Long-standing volunteer firefighter Debs Stilgoe-Brooker has taken over the helm at the Willowby Fire Station.
She is one of just a handful of women in a fire chief role South Island-wide, and the first Canterbury-wide.
She draws motivation from being a good role model for her teenage daughters, Penny and Amy, who are also volunteer firies at the station; husband Vaughan is not a firefighter.
Debs is a 21-year veteran and was deputy fire chief.
She was appointed to the top role after applying for the position vacated by Steven Russell. He was at the helm for 28 years.
Steven has stepped back from the role, but remains on crew at the station, Debs said.
In other changes, Johnny White had been appointed deputy fire chief and Todd Smyth ranked an officer.
The changes took effect from July 1 and Debs is more than ready.
She is calm and works well under pressure on the fire ground.
And considers the brigade and its members like an extended family.
The station, formerly known as a rural fire unit, attends mostly vegetation fires (as a natural environment crew) and acts as back up crew during house fires.
They have a fire appliance/ tanker that carries just short of 6000 litres of water and up to six people.
Willowby attended 41 calls last year, many during the peak spring and summer seasons. They cover between the Ashburton and Hinds rivers, with a zig-zag area just over State Highway One and out east to the coast.

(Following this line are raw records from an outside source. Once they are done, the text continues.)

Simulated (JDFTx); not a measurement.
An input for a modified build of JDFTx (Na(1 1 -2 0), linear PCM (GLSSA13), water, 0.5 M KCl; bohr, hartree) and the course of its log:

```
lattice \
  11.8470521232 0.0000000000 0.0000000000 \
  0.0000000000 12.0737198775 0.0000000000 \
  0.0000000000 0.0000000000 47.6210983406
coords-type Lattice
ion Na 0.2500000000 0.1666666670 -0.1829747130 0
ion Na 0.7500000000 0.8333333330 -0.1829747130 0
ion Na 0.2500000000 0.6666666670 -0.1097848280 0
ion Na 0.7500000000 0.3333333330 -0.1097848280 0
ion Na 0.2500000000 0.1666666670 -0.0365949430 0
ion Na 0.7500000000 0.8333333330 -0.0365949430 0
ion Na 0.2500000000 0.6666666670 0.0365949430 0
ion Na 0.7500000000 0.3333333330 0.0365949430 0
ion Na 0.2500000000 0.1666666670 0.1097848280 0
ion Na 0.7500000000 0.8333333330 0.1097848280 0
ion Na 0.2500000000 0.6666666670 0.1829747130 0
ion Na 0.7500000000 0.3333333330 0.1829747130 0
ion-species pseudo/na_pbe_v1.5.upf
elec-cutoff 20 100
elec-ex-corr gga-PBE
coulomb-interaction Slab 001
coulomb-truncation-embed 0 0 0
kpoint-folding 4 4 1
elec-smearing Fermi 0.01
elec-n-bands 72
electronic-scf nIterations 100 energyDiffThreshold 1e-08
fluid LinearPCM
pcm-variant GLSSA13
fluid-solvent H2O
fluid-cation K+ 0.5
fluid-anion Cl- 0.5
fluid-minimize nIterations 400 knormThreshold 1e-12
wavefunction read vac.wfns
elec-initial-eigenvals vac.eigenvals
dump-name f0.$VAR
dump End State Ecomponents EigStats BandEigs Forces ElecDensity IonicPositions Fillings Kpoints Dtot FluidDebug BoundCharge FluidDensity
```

Debs started with the station in late 1999, at a time when there were no female firefighters on the force; there are now six at the station, including Penny and Amy.
She lived just 200 metres down the road. The siren went but wasn’t answered, then it went again and Debs thought “I could do that”, so she did.
Debs joined along with neighbour Louisa Russell, the wife of the former fire chief and together they proved themselves to the stalwarts in the brigade.
She proved to be quite good at it too, and turned out to as many fires as she could.
She has also pushed herself to learn, gaining qualifications along the way. And got involved in the station workings. She was secretary for many years and a trustee for around five years.
The new Willowby station office is one of the many benefits to come out of Fire and Emergency New Zealand’s nationwide amalgamation in 2017 of urban and rural fire forces.
The station also has toilets and a 30,000 litre water tank bought with support of businesses in the community.
There were now uniforms to wear for training, and practices and training requirements to meet. There was also more accountability required from volunteers.
The amalgamation has seen more structure involved in being a volunteer, which has its upside, but also put more onerous on volunteers, Debs said.
The station lost a few volunteers during the initial amalgamation, Debs said. But had a steady crew of 20 in place now; 18 operational and two in management support.
They included fathers and sons, husbands and wives, sisters, several sets of brothers, cousins, work colleagues and lifelong friends, she said.
Debs works as South Island manager for MaxCare, and travels to some remote rural communities.
She has the full supportive of the company which has equipped her company vehicle with a defibrillator, a fire extinguisher and first aid kit.
Debs also carries a full firefighter uniform, in case she can help other brigades in action.